Sunday, July 08, 2012

Living One Life

For over a week now, I've been away from home and in the midst of what I've come to think of as a spiritual palate cleanser. Once again I see that God my Father always knows exactly what I need. That whole omniscience thing is quite an advantage. And I, for my part, learn to say "Yes, Lord" on a daily basis, and that I don't have to understand the why of everything that happens at every moment.

A few months ago, I wrote a post called "Living Two Lives" in which I mulled over some issues of  how I handled my spiritual life as a child, and some difficulty I've had in carrying that over into adulthood. Oddly enough, I'm now back in my childhood hometown with my face smack in as much of the concreteness of my childhood as is left. I wasn't at all expecting this, but like I said, God has His ways.

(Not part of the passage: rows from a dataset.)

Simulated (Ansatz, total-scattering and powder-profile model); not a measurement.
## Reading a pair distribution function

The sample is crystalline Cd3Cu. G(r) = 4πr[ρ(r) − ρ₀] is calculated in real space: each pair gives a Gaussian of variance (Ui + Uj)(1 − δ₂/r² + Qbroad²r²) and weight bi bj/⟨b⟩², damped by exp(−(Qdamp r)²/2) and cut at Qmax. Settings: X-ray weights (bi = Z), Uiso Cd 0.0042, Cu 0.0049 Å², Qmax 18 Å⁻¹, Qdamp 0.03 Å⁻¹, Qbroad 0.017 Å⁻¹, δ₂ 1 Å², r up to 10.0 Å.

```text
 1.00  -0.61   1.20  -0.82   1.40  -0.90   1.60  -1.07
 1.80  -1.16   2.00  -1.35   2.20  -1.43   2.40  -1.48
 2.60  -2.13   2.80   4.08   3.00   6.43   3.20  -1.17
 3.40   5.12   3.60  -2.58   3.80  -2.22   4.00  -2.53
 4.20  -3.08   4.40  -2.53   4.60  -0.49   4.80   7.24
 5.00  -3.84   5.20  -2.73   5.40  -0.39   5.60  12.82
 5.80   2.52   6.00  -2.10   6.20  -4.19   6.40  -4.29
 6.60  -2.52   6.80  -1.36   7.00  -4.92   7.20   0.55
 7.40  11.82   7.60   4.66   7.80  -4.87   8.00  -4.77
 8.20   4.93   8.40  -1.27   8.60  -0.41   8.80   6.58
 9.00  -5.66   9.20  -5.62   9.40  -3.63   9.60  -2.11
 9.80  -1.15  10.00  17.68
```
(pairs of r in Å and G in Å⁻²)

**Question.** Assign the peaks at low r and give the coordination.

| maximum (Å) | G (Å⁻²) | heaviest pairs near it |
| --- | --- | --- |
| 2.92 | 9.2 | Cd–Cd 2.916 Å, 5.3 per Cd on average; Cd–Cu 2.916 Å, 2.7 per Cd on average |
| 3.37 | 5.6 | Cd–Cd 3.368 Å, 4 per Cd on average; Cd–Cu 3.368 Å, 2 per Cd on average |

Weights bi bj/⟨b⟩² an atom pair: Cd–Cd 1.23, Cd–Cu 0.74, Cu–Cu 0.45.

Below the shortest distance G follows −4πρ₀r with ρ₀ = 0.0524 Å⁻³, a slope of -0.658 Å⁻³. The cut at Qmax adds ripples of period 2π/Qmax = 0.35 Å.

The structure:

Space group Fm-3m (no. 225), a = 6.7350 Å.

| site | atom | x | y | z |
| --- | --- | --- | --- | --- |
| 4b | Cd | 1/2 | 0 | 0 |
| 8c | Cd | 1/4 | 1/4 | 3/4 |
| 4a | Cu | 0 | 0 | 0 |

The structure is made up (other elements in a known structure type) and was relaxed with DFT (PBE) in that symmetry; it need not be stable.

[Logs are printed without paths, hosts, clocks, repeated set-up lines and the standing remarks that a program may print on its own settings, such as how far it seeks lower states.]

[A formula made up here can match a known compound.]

When I wrote that post, I felt every bit of the intensity of it. The post is no lie. But life does flow onward. Two things seem much clearer and much calmer to me right now. One is this thing that God has been reminding me of again and again for at least twenty years: He calls me to be myself. And the only way I learn to be myself is by looking at Him. It seems a classic theme of dramas from Rudolph the Red-Nosed Reindeer to Yentl that sometimes people need a lot of courage to strike off on a path to be true to themselves, to be who they are, despite the voices around them. I can tell you it is pretty terrifying when you sense this call but have no idea where it leads, or perhaps deep down you do, but it seems so contrary to everything that you've learned is right and good that you don't know how to proceed. So, you have to fake something somewhere along the line until such a time as you learn how to have all the pieces come together. For me, embracing the Catholic faith as someone with a contemplative, mystical bent has been this kind of journey. I see now that it wasn't only my rabid anti-Catholicism as a child that was a roadblock in the way. Self-rejection was a far larger roadblock and one that was much harder for me to see at work. I suppose it stands to reason that the whole point of God repeatedly telling me to be myself is that I always thought I had to be like someone else in order to please Him. Or at the very least, if I was going to be me, I had to make fun of myself for being so damn weird. I finally see that to think that way is to insult my Creator.

All I know is that there are a thousand and one ways for the heart to become a torture chamber. God's enemy is always ready to help the torture along, to be sure.

But the other thing that has become so clear to me is that God gives peace. Union with God's will simply gives peace and is worth any and every struggle that it calls for. The struggle is primarily that of overcoming sin and pride, because humility frees intimacy to happen, and only when we humble ourselves before God are we able to enjoy the intimacy of uniting our wills to His. Only when I can humble myself in my own estimation am I able to accept myself as I am. Only when I can do this can I accept others as they are. And all of this can only happen in the awareness that God's mercy comes first. His tsunami-like torrent of love for me makes it possible for me to face my sin, my pride, and to embrace humility and acceptance without fear of obliteration. I have to know how deeply I am loved, or there's no hope for me at all.

So, the one life I live is this: God deeply and profoundly loves me. In fact, He'd even die to prove it. (Oh, wait -- He did!) And into this infinitely deep and wide love I can fling myself, whole and entire, with no fear of harm, and I do every day, saying "Yes, Lord, whatever You want." Living this some days may thrill me, some days this may break me, some days this may seem dull and meaningless. God will always, always do what is best for me and He is always to be trusted.

That is my one life. Me, broken sinner that I am, living for God as He teaches me in His Church and under His mercy.